Ableism and intersectionality

To be catapulted into the category of “disabled” from one day to the next, which is what happened to me, is a special and strange experience. Without any prior knowledge of this new identity which is suddenly attached to us, the only frame of reference one has for understanding it is that of the able-bodied man or Woman* one has been up until then. Thus the disability is perceived from the outset as a tragedy that can only lead to an unhappy life; as for the body, it is objectified as being less valuable and having less value. However, there are some people—among whom I include myself—who lovingly reappropriate their body. They change the mainstream interpretation of the experience of disability to see it above all as a set of discrimination, exclusion and oppression experiences.

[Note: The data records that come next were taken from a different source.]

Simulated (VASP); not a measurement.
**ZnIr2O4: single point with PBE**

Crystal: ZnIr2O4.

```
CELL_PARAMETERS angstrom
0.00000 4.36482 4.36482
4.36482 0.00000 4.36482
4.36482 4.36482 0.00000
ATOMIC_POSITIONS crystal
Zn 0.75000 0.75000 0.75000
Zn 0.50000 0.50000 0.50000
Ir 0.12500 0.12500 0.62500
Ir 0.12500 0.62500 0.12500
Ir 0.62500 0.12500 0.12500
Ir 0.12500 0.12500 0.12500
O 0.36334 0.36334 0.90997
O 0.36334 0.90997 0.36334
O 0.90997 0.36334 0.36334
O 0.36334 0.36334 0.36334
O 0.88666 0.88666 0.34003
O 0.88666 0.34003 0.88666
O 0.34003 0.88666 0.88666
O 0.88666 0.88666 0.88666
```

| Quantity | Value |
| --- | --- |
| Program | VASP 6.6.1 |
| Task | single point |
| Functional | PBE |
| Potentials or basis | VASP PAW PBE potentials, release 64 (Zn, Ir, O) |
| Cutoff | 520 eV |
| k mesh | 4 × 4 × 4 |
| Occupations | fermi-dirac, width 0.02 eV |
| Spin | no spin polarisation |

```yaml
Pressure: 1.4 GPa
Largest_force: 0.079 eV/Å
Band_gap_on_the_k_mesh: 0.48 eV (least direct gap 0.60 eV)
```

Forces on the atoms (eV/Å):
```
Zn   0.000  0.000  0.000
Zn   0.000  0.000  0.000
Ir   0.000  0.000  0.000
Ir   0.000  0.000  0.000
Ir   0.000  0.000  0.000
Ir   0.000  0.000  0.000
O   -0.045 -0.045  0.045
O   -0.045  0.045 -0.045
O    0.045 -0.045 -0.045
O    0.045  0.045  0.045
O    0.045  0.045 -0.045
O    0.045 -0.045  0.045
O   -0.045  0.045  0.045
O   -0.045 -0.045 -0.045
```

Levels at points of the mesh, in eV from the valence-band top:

Although I was aware of the systematic discriminations and oppressions, as I was of the similarity of my experience with those of other marginalised groups, it took me a long time to realise that there was a concept that gave a name to my personal experience. This concept— ableism—provided me with a lens that explained both the dislove of disabled bodies, and the violence of all kinds that they are made to suffer. It was through reading texts by English-speaking activists that I encountered this term, and it was in the same way that I first heard about Kimberlé Crenshaw’s concept of intersectionality. This came to complete the framework needed to analyse my essential experience as a disabled Woman* from a point of view 32 that was less reductionist than the single approach-angle of ableism.

I am currently an activist in Collectif Lutte et Handicaps pour l’Égalité et l’Émancipation (CLHEE), a young action group of disabled men and Women*, which seeks precisely to interpret and explain our realities in terms of ableism, while placing this in an intersectional context.

In France, the main organisations representing disabled people cannot be regarded as anti-ableism campaigners. In fact their discourses often support ableist ideology. But beyond their discourses, in practice, their main activity is to manage institutions, and in this regard it is useful to remember that institutionalisation has been condemned by the UN Convention on the Rights of Persons with Disabilities (CRPD).

As for French feminist movements, they mention disabled Women* still too infrequently, often anecdotally, and in almost total ignorance of the specifics of their realities, naming them without managing to make them visible. Some mention them while adopting a clearly ableist perspective. Moreover, there is just one single organisation that exists for the defence of disabled Women*. However well it takes account of the double discrimination they suffer, it does not claim to represent intersectional feminism.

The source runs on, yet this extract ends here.